I've heard a lot in the last year about how God loves cities. Our church did a series on it and I read a post a while back from Hannah Brechner about how He started with a garden and ended with a city and it meant something.
Lately as I've driven to and from work, it's been dark both directions. And I've noticed that if I squint, it almost looks like I'm surrounded by Christmas lights. The tail lights are red sitting in front of me and the headlights are white dancing toward me. And each time I realize they're headlights, I feel a little sad.
Where are all of these people going? I wonder each morning. Are they going toward a job they love? Or are they sad to drive to work? Are they leaving little ones at home with a nanny? Or is their backseat full of kiddos with sticky fingers and full tummies? Did they sleep well? Are they stressed? What are they working for? For money or love or worth?
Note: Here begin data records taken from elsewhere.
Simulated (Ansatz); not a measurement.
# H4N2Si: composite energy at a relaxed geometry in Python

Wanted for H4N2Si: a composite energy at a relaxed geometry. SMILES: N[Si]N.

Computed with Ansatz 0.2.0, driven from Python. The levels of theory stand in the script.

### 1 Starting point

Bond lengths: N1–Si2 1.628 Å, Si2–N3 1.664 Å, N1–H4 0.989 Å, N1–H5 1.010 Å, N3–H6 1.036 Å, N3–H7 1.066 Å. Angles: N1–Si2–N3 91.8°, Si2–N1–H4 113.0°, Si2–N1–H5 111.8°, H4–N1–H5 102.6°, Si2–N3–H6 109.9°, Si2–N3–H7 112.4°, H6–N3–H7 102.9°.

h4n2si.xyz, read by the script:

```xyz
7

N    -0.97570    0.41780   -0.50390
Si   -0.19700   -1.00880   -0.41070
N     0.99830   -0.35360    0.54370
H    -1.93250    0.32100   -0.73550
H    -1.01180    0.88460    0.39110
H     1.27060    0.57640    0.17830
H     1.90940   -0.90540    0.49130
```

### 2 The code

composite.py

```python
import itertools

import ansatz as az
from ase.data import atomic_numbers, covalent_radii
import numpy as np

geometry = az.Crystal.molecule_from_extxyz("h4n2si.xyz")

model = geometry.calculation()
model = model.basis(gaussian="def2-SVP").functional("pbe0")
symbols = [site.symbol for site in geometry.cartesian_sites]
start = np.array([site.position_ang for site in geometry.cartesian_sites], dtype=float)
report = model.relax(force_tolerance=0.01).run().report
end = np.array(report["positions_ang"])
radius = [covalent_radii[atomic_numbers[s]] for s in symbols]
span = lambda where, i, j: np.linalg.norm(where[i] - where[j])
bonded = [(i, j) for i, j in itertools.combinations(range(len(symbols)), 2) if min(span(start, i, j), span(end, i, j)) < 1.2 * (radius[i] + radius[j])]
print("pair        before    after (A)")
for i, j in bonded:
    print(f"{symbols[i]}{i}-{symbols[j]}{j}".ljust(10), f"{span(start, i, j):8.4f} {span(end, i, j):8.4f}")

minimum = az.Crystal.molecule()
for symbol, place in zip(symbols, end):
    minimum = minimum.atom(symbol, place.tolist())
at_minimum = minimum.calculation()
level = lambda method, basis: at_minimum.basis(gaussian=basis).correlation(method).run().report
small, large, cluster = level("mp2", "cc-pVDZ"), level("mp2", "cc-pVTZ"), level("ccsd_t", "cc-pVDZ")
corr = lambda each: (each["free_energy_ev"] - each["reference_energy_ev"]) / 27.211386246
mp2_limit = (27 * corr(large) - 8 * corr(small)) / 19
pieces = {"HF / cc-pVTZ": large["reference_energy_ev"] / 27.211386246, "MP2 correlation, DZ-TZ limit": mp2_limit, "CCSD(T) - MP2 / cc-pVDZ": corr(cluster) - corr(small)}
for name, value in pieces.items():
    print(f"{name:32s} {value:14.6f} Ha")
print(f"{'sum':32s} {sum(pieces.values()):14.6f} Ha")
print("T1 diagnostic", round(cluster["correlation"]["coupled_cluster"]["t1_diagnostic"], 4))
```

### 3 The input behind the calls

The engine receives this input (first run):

For a while, I thought I loved cities. But, as I've gotten older, I've found that they tend to overwhelm me. It's not so much the surface level things - like traffic and the effort it takes to run errands, though those things tire me every once in a while. It's the bigger issues that break my heart. It's the poverty, the hunger, graffiti and loneliness in a city that overwhelm me. It's the the fact that you can be fully and wholly surrounded by people all the time, but can feel so alone. It's that there are so many people in need, that I feel like I can't begin to dent the issues.
But, as Chris always tells me, we have to pay attention to the tension in our lives.
And city living creates tension for me. There is so much pulling at my heart - to invest in, care for, connect with. And then, there is a yearning deep inside me to lace up my shoes and run to a small rural community like my hometown in Indiana.
As I get older, I understand more every day that the things that overwhelm me tend to be the things I need to unpack. It's the honest conversation I'm avoiding and the hard decision I need to make. They're the things that help me grow and learn to love others better. They're the scary decisions when there's a much easier option.
It took Chris and me a little while to find our wedding venue, because my main criteria were (1) to be in a garden and (2) not to feel like a city. It turns out, that's a tall order in Atlanta. But, we finally found a spot that's surrounded by flowers and has no skyline view or bright lights. I wanted our wedding to feel calm and intimate in the chaos of the city.
Lately I've learned that this is exactly what I need in the overwhelming times in my life. I'm called not to run from them, but to stay put. I'm being called to create my own sanctuary - my own quiet in the storm. I'm learning that there is growth in the chaos and beauty in pain. The things that break our hearts, create tension and make us want to give up and run the other direction, are so often in the places where we need to stay put.
I don't know what you're fighting for today, but if you need a reminder, take it from me. Keep going; carry on. Don't run from the real stuff. If you find yourself knee deep in tension, soak it up. Let it wash over you. It will not bend you or break you, but instead, shape you into someone stronger and more powerful than you could ever imagine.